Avoid paying the costs of assessment: 7 issues considered by costs judges when determining solicitor's costs under the 1/5th rule

A recent decision in Bentine v Bentine [2013] EWHC 3098 (Ch) has changed the current practice applied by the courts when dealing with the 1/5th rule under section 70(9) Solicitors Act 1974 .  But what exactly is the 1/5th rule and what has changed?

The 1/5th rule

Clients should be kept up to date with the costs being incurred on their behalf, especially since the 1 April 2013 reforms which seeks to place an increased emphasis on costs management alongside case management. However, in the unhappy event that a client disagrees with their solicitor’s costs, those costs can be subject to a detailed assessment under the Act upon application of either the client or the solicitor for this purpose.

If, on assessment, the solicitor’s bill is reduced by 1/5th or more the solicitor is required to pay the costs of the assessment under s 70(9) of the Act, (previously found in earlier Solicitor Acts when it was known as the 1/6th rule).  Any practitioner who has been involved in a detailed assessment will know that the costs to undertake one can be considerable.

What is taken into account when applying the 1/5th rule?

The practice of the costs judges to date has been to apply the 1/5th rule to all costs incurred by the solicitor; whether or not they were within the solicitor’s retainer.   However, this approach did not take into account the Court of Appeal decision in Re a Solicitor [1936] 1 KB 523; a judgment  which surprisingly appears not previously to have been applied in any 1/5th rule case.
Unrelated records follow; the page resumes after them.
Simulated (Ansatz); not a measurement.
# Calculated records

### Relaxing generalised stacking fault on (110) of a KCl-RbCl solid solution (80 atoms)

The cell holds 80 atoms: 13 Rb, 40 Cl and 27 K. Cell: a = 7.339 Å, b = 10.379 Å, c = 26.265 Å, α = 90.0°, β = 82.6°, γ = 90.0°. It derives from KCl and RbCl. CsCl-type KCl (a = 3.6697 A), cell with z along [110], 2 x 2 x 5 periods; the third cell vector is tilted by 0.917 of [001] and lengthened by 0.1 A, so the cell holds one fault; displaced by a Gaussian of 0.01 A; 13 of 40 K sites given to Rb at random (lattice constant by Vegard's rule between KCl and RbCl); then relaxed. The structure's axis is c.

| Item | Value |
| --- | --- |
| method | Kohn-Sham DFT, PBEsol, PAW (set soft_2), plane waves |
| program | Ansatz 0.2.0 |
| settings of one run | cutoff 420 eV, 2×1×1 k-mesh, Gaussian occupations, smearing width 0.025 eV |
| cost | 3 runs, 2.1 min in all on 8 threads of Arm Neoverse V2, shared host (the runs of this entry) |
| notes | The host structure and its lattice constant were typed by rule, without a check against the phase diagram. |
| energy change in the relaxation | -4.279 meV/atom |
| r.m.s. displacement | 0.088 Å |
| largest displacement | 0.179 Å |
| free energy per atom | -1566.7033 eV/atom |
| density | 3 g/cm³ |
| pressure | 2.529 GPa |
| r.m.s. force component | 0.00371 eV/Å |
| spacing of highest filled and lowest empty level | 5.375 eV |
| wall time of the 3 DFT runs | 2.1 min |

Following the appeal decision in Bentine  this situation will change. There, the court, held that that the courts are bound by the Court of Appeal decision which provides that where items in a solicitor’s bill were struck out by the court, on the basis that those items of business were never included in any retainer given by the client, they ought not to be considered for the purpose of calculating the amount disallowed under the 1/5th rule. Below, the costs judge had reached the opposite view and from his decision, the solicitors had appealed.

What does this decision mean in practice?

This is an important issue for practitioners as the difference may well have a profound impact on whether the client or the solicitor ‘wins’ under the 1/5th rule.  For those interested in seeing the potential impact of the change, the judgment in Bentine includes an appendix which reworks the costs figures excluding costs which fall outside the retainer.  It can be seen that this can change the ‘winning’ party on assessment from the client to the solicitor, depending on what sums are regarded as being outside the client’s retainer.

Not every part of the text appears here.